That's a very naive view of what Spam is and what it contains. If it was 
that easily traceable, people would have stopped most of it by now.

> In the case of harassment, there is some form of relationship between 
>the harasser and the harassee, or in case of a stalker, one would 
>expect to find some other evidence (e. g. a huge collection of photos).

Once you've found them, but if they are using a neighbour's open wifi, 
that could be almost impossible.

>Dealing with a large scale copyright infringement (sufficiently large
>to bring that within the ambit of a criminal offence) you would have
>other corroborating evidence and, more significantly, payments made to
>the person distributing the works, which is what seems to attract the
>FBI attention.

Again, very naive view of what's happening with (eg) pirated movies. 
Most of the people distributing them on P2P are not requiring payment.
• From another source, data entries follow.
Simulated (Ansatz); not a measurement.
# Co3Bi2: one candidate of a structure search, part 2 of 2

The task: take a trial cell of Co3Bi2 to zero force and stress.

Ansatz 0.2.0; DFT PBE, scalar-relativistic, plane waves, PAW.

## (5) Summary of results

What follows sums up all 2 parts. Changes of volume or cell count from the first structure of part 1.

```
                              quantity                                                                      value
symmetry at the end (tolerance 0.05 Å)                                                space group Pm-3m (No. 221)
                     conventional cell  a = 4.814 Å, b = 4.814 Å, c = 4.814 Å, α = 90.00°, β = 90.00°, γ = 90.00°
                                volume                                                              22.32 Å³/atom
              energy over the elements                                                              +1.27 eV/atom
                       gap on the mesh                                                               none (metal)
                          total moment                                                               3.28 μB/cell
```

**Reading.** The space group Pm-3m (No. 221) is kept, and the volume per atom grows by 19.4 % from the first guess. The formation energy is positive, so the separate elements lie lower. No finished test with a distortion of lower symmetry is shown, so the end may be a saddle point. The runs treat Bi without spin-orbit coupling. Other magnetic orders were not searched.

>The problem seems to arise (and this appears to be the case in the
>original article that you have pointed to, or at least that is the
>inference I am making from abstracts of the court filing quoted
>therein) when the IP rights holders (or their agents) use torrent
>tracking to identify those who they think are "sharing" and have
>diddly-squat by way of corroborative evidence. In the first MediaCAT
>judgment [1], there was an explicit point being made by the judge
>about the fact that mere "IP address" evidence is quite simply
>untested and the judge did not appear to want to test it there and
>then. What you seem to be suggesting is that such evidence (even
>though produced by an interested party without any corroboration) is
>sufficient for civil/criminal liability. Are you seriously saying that
>you are happy with that situation?

I'm not at all happy with the way some previous investigations have been 
bodged. That's why better traceability would significantly increase the 
probability that the IP address could be linked to the infringers.